I have no intention to write an obit. The closest to an obit you can find on Swans is that of Peter Byrne, which as always is creative and often personal. For boiler-plate obits, do not hesitate to read those of The Independent, The New York Times, The LA Times, The Guardian, The Telegraph, The Scotsman, etc. There are many more, but they all look pretty identical (I would recommend The Independent -- slightly different...). However, you will note two details. First they cannot agree on Charles's date of birth. Is it January 26, 1932, or January 26, 1934? It's the former but the scribes know not. I figure each newsroom has a file cabinet filled with ready-made obits. When the personality passes away a scribe is assigned to the job. All he or she has to do is write an intro and end with the usual "he is survived by his wife xxx and son zzz." Pretty simple. For birth date, check Wikipedia. It says 1934. So you have it.
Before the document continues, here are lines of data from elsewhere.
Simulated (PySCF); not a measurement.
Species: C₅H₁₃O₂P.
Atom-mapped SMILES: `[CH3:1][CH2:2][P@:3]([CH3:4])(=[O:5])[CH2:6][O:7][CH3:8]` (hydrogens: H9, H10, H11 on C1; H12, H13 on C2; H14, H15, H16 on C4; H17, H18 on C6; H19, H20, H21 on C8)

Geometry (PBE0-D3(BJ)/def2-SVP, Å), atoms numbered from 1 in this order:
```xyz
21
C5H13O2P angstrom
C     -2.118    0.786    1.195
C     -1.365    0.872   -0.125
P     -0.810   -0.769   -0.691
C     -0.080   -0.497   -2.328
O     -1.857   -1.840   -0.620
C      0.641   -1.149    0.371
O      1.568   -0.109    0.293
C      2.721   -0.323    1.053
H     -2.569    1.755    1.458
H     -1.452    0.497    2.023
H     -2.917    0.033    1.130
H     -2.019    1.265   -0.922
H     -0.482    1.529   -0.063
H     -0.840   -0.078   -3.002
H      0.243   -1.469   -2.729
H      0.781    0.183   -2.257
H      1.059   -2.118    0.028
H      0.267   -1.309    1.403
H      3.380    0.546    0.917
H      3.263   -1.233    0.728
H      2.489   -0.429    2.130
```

The second detail to note is that none of them mentions the collaboration of Charles with Swans. Nine years and 200 pieces that are not mentioned, as though obliterated from his life and career. It should tell you something about the quality and objectivity of the MSM (or presstitute). Amusing...
So, no obits here, just a few reminiscences.
I don't exactly recall how Charles landed his plumage on Swans pond and found his way to Swans Island (not the one in Maine, the one on the Web). Perhaps it was his life-long friend Ivan Gold who told him to check out Swans. On November 15, 2004, we published his first piece, a book review, "Lisa Appignanesi's The Cabaret," until nine years later, before fading away, he sent us his 200th and last contribution, "Remembering Lenny Bruce."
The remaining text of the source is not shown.